By Juliet Eilperin
Washington Post Staff Writer
Wednesday, October 17, 2007
The costs of climate change to the United States will outweigh its benefits, according to a new University of Maryland study.
The analysis, conducted by the university's Center for Integrative Environmental Research and funded in part by the advocacy group Environmental Defense, represents the first comprehensive economic analysis of global warming's impact on the nation in the years to come. But the study's authors declined to put an overall price tag on climate change's future impact, saying it is impossible to predict how it would affect the U.S. economy on a broad scale.
"Economic costs of climate change will occur throughout the country," said Matthias Ruth, the study's lead author, in a conference call with reporters. "We've connected the dots as far as the data would allow."
Global warming will strain public budgets and raise the costs of cooling American homes, the authors write, and it will provide only temporary benefits to the mid-Atlantic's agricultural sector. For example, a predicted rise in sea level would require Hawaii to spend nearly $2 billion on upgrading its drinking water and wastewater facilities over the next 20 years.

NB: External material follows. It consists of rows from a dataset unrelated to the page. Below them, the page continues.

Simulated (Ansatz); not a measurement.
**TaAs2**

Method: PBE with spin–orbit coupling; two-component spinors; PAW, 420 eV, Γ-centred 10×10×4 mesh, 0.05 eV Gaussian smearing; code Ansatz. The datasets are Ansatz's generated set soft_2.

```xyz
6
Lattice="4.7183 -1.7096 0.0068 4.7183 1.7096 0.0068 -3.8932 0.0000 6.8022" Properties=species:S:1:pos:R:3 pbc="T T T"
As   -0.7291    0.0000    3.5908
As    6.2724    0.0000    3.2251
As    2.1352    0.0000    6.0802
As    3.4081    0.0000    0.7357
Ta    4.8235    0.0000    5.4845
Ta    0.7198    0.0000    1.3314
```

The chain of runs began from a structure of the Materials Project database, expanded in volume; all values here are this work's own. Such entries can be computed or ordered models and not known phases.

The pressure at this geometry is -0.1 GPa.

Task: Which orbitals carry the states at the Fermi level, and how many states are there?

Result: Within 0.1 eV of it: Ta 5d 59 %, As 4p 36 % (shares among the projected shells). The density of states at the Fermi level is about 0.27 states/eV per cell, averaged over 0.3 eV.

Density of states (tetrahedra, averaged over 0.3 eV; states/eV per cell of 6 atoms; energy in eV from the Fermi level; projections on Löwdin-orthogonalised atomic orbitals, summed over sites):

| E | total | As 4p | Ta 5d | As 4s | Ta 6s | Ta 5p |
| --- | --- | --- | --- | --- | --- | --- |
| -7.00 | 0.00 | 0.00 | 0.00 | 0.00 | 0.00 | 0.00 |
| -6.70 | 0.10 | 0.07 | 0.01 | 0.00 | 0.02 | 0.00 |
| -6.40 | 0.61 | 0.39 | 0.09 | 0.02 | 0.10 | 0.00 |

The report was deliberately less broad than the Stern report the British government released a year ago, which estimated that failing to address climate change could lead to environmental problems that would cost 5 to 20 percent of the world's annual gross domestic product.
Terry L. Anderson, executive director of the libertarian Property and Environment Research Center in Bozeman, Mont., said he found yesterday's study more believable, because more targeted analyses of individual sectors in different geographical regions "can be reasonably informative. I have more faith in microstudies than the more sweeping ones."